Banish is the demon version of sheep. So, how much utility the two classes contribute in terms of CC depends solely on the type of setting and dungeon that Blizzard puts in the game. An all demon dungeon would see lock utility go up, and an all humanoid dungeon will see mage utility go up.
Counterspell is especially gimicky. Only encounters that are designed specifically to require CS will need mages. And rogues and shammys can interrupt as well. So its not even unique to mage.
Same for decurse. And mages aren't the only classes that can decurse.
On the other hand. A lock's utility benefits in the most obvious way. It increases raid DPS. COE, COS both increase raid DPS, including the locks own DPS. So, there is a clear benefit that is not gimicky. it is used every single fight unlike stuff like CC or interupts.
Same for lock healthstones. Everyone takes a healthstone. Simply because it is a constant assurance of a additional health potion on a different cooldown timer. You can have 3 locks, with different versions of healthstones, so you still get utility.
Mages give the same AI buff to everyone, and the same free mana biscuits, which can all be done with just one mage. You don't get any additional utility for adding a mage. While you do when you add a lock.
And SS. Its a uniquely lock utility.
So, at the end of the day. Warlock utility is just so much more useful and commonly used than mage utility is. Mage utility is too gimmicky and dependent on dungeon design. Nothing to CS, spellsteal, or sheep. And mage utility plummets. Take the next expansion. Naxx will be a raid dungeon. And I bet the lich king's dungeon will also be filled with undead. Undead can't be sheeped. So, mage utility won't be anything to shout about in such settings.
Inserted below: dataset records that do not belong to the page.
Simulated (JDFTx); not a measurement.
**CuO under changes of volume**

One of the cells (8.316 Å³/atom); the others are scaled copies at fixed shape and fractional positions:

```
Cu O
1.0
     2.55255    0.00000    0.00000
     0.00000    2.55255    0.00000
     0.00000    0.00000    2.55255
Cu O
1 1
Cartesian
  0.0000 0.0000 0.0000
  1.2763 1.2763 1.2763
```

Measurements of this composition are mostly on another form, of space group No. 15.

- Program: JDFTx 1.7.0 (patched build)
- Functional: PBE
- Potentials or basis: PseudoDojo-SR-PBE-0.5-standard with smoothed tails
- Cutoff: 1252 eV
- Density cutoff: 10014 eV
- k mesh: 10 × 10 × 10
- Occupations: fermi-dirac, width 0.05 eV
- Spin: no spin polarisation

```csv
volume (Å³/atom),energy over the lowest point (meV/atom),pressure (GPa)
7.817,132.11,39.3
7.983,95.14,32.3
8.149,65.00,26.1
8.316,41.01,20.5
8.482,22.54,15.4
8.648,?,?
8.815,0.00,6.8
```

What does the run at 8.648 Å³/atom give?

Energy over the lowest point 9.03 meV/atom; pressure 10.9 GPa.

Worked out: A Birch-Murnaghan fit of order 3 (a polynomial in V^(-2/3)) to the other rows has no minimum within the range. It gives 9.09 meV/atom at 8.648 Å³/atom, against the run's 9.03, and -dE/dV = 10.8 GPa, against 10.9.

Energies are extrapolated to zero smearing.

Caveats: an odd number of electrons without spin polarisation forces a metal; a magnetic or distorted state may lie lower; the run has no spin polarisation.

And mage AOE isn't really that much superior to lock AOE. Seed is quite competitive even to AE spam from an arcane mage in most situations and beats all other mage AOE quite handily. Plus it is far safer to cast seed from afar than it is to go up close to AE. But mages are forced to do so because this is their best AOE. Oddly enough. Mage AOE is good because of its snare aspects and because it helps to trigger seed. So, its the utility aspect of mage AOE that is good. Not so much that we are kings of AOE.